Wednesday, November 08, 2000


Businesswoman gives homes fresh, new look

By JAN HOGAN

By JAN HOGAN

VIEW STAFF WRITER

Giving a home a new look can be costly.

A sofa here, an end table there, a piece of artwork on the wall -- it's enough drive a homeowner to debt.

That's where Ruthanne Hatfield comes in. In fact, she comes right into your home and provides the fresh look without purchasing so much as a knickknack.

Using only the room's existing furniture, Hatfield will rearrange everything so it has a professionally pulled-together look.

She's not so much an interior designer as she is an interior re-designer. In fact, her company is called The Art of Interior Placement.

"Each room has a focal point," she said. "Whether it's a window or a fireplace or whatever, but once I identify what it is, I can build around it."

To re-do a room means removing the knickknacks, the wall hangings and all the furniture and starting with a barren room. She then assesses what the room needs and works her magic.

Hatfield estimates she's done about 300 rooms in the past four years, with much of the business coming from other businesses.

For individuals, her first visit is an hour-long consultation, which costs $50. From there she can determine if the job will take half a day or a full day and set her schedule, and price, accordingly.

For those who want to move the furniture themselves, she'll advise them on proper placement for $100.

Hatfield displayed her room design talent as a youngster, beginning with her family's house.

"My parents were never sure what the house would look like when they came home," she said with a laugh.

She earned her degree in Interior Designing and Space Planning at Endicott College in Massachusetts, but her particular talent for discovering was realized by taking an intensive week-long course. The result is Hatfield can create a room where people naturally feel comfortable.

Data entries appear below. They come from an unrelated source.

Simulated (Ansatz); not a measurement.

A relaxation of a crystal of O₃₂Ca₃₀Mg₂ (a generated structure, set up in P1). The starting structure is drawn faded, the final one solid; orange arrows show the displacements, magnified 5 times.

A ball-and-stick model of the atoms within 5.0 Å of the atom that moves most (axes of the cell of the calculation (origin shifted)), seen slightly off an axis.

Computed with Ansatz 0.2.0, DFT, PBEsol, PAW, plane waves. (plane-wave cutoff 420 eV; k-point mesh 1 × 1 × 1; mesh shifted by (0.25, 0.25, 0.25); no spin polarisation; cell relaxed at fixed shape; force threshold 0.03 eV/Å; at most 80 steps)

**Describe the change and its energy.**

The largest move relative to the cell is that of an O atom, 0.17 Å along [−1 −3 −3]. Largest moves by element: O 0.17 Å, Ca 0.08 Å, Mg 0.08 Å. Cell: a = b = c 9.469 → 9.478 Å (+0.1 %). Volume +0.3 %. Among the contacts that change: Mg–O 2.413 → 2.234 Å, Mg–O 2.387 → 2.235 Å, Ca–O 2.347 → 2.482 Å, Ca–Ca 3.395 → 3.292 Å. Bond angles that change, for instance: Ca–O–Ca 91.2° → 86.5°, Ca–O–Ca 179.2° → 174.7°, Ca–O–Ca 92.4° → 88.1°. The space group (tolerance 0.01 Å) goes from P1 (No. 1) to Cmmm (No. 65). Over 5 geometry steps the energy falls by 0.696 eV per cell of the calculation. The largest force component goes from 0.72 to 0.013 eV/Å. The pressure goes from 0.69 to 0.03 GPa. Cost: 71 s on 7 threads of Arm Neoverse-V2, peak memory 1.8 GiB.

One of the mistakes people make when they decorate a house is to have two large pieces of furniture facing each other. It gives people nowhere to stare but at each other, she said. Another mistake is to back a couch up to the longest wall and center a picture above it. Too rigid, Hatfield noted.

She likes to pull furniture away from the walls and create cozy conversation areas, set off with the correct lighting and maybe an area rug.

She said her most challenging project was making over a huge room which had completely straight lines. Undeterred, she followed her basic rules for incorporating the space, using multiple levels of height to draw the eye and making the largest upholstered piece anchor the space, and her instincts just took over from there.

"You know the job is done right if you have winding traffic patterns," she said. "You need peaks and valleys. People like to discover little treasures as they go along."

One-quarter of Hatfield's business is staging a house for re-sale. Another 23 percent involves new-home move-ins or setting up the furniture as soon as the movers truck it in. She likes those projects as it gives her a clean slate with which to work. That and she doesn't have to move the furniture twice -- a big plus.

While mixing the tastes of young newlyweds is challenging, not trampling on the "But I've had this for years" mentality of second marriages is harder. Hatfield has had to mix leather with chintz, paisley with animal prints -- but she does it.

"Sometimes I put a throw on the leathers," Hatfield admits. "But I've found that having a third person there to arrange everything usually stops the fighting."